Reuben Burrell, better known as “Mr. B,” worked at Hampton for 66 years as a photographer. Throughout his career, he captured moments of student life, ceremonies and historical events. Although he is not as well-known as King or Parks, he has made just as much of an impact in regards to Hamptonian history. Legacy Park stands as a reminder for students to take note of these individuals’ historical accomplishments.

“First of all, I believe that the chief reason for [Legacy Park] is promotion of learning,” President Harvey. “I want students to research these figures. Be thankful. Giving thanks is a virtue. Give thanks for people who help us. I don’t care if you’re 15 or 50, it is important.”
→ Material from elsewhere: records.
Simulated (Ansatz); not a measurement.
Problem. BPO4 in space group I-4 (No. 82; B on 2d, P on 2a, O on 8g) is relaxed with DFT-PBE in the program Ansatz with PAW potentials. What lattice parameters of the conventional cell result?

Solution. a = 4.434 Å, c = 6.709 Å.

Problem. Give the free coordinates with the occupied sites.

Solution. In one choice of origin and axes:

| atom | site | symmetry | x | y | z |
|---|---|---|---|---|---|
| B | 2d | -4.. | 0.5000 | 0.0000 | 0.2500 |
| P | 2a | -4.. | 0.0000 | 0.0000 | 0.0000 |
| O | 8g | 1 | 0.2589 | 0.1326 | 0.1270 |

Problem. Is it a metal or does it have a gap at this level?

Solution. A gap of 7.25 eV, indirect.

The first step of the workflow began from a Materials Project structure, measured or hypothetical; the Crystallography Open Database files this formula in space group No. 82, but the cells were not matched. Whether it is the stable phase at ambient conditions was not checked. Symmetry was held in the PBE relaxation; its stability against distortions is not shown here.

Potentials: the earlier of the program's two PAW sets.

Most statues received a warm reception from faculty and students here at Hampton. Many students were confused about the inclusion of former president George H.W. Bush. Despite the controversy, throughout his presidency, Bush was a very big advocate for Historically Black Colleges and Universities and also had shown his support for the United Negro College Fund. His support began long before his presidency; it actually started while he was attending Yale in 1948 as an undergraduate. During his first year of office, Bush created the Presidential Advisory Board on HBCUs. This board was established to provide specific strategies to help improve the schools. His advocacy and constant support for HBCUs and Hampton University are prominent reasons why he is memorialized in Legacy Park.

“George H.W. Bush was very friendly to HBCUs,” President Harvey said. “He started the UNCF chapter at Yale. Black colleges received more money from the federal government [under his presidency] than [that of] any other president. Hampton University received unprecedented support from the federal government.”

Others honored in Legacy Park are Frederick Douglass, Jerome Holland, Mary Jackson, Mary Peake and William Howard Taft.

Legacy Park now serves as a new, beautiful and educational attraction at Hampton University. Students are encouraged to research the historical figures that are featured in the park to learn their special significance.